# Main concepts

# Forecast model

Weacast aims at gathering, exposing, and making use of weather forecast data generated by forecast models. It does often exist different instances of a forecast model producing more or less accurate data, usually in term of spatial or temporal resolution. As an example the GFS (opens new window) model produces data at 1° or 0.5° degree of resolution with different time steps (e.g. each 3 hours until the production time + 240 hours). The production of a set of forecast data is called a run of the model and occurs on a regular daily basis, e.g. every 6 hours.

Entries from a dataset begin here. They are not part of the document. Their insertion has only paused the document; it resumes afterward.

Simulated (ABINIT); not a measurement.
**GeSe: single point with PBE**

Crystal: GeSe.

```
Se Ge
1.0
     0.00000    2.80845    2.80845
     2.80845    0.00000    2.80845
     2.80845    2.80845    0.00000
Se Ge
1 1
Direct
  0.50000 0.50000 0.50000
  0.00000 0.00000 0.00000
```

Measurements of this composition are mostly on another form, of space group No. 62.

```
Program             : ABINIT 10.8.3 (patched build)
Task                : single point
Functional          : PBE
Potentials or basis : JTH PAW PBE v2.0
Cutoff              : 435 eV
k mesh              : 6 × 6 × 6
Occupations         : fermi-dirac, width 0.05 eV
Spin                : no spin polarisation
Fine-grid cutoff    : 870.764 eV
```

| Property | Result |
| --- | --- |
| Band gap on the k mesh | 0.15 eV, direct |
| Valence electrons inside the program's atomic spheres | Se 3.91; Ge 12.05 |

The spatial properties of a model instance are completely defined by a grid. The temporal properties are defined by interval values describing at which frequency/time the forecast data are produced (so called run interval/time) and which time steps are available (so called forecast interval/time).

# Forecast element

Each configured forecast model instance output hundreds of forecast elements (i.e. meteorological elements) such as temperature, wind direction, etc. Forecast data are continuously updated because the model instance produces new forecast data for its elements every N hours.

# Probe

Probes are virtual sensors used to probe forecast data at specific locations of interest (e.g. airports, cities, stores, etc.). It does exist two kind of probes:

  • on-demand probing, which allow to compute on-demand forecast element values for a given forecast time and a set of locations,
  • probing stream, which allow to automatically and continuously compute forecast element values for a set of locations as new forecast data are gathered.

TIP

Probed values are computed using interpolation of the forecast data.

# Probe results querying

While on-demand probing directly returns the results you asked for, probing streams generates the results continuously without your intervention. We thus need a way to query the persisted results on-demand using:

  • selectors: to find all results where an attribute has (or does not have) the specified value (e.g. forecast time);
  • comparison operators: to find all results where the target element value is less, less or equal, greater, greater or equal than a given value;
  • spatial operators: to find all results located within a given geometry on the ground (e.g. in a given radius around a point),
  • aggregation operators: to aggregate all target element values for a set of forecast times.

# Alert

Alerts are user-defined conditions automatically and continuously evaluated on streamed probe results as new forecast data are gathered. It can be viewed as an automated query of the probe results that will raise an event whenever a matching result is found. With alert you can create triggers which will fire on an occurrence of the selected weather conditions (temperature, humidity, pressure, etc.) in a specified period of time and area.